They get closer. Human is so eager; he knows those other Humans are around somewhere!
Human’s eyes dart to the Right for people to bully; Human’s eyes dart to the Left; Human turns his head to look Behind.
Then a stick snaps somewhere. YES!! His prey is nearby! This time he’ll tell them who’s boss!
Human surges forward and the pokey collar pokes again, but he’s so excited that he can barely feel it.
Then in the distance……from the undergrowth……coming towards them……….emerges a……………………HUMAN.
Human is getting ready.
That other Human can’t Run. Can’t Hide.
THE OTHER HUMAN IS GETTING CLOSER……….and Human is ready to attack! Gorilla keeps on walking!
The Leash tightens more, and the pokey collar pokes, but the adrenaline is going and Human can’t feel it.
They are close enough! Human Yells and Screams, COME ON OVER HERE, I COULD TAKE YOU AND YOUR GORILLA IN A FIGHT, I WILL BEAT YOU UP, YOU UGLY FACE!, whereupon Gorilla makes Loud Angry Noises, helping Human yell at the other Human, and pulls Human back with his Big Strong Hand.

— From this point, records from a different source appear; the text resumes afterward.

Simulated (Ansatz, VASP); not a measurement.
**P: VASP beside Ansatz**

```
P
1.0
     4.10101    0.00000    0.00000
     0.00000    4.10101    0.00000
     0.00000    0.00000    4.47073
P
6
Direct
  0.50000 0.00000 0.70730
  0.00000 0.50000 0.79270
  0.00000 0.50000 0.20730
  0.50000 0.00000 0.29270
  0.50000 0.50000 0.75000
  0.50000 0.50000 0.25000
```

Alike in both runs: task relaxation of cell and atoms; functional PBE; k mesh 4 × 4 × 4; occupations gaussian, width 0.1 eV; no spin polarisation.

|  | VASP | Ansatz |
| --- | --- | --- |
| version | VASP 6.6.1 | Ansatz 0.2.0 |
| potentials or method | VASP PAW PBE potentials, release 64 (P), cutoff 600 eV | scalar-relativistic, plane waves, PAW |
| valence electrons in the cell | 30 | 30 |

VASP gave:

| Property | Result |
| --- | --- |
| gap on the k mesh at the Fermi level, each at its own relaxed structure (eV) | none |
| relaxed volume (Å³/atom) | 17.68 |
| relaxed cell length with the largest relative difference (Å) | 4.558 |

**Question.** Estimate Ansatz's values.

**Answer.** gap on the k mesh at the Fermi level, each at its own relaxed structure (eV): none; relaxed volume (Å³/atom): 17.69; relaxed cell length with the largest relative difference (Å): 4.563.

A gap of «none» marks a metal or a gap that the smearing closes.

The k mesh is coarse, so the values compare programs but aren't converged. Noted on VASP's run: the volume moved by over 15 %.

They keep walking together, searching for the next dog to yell at. This is so much fun! Human loves his walks with Gorilla, and can’t wait to tell more of those other nasty humans off!
Thus ends the Parable of the Gorilla and the Human in the Human Park.
So, nothing productive happened, but none of the doom and gloom happened, either. There is your typical reactive dog walk, with someone who doesn’t know how to train their dog.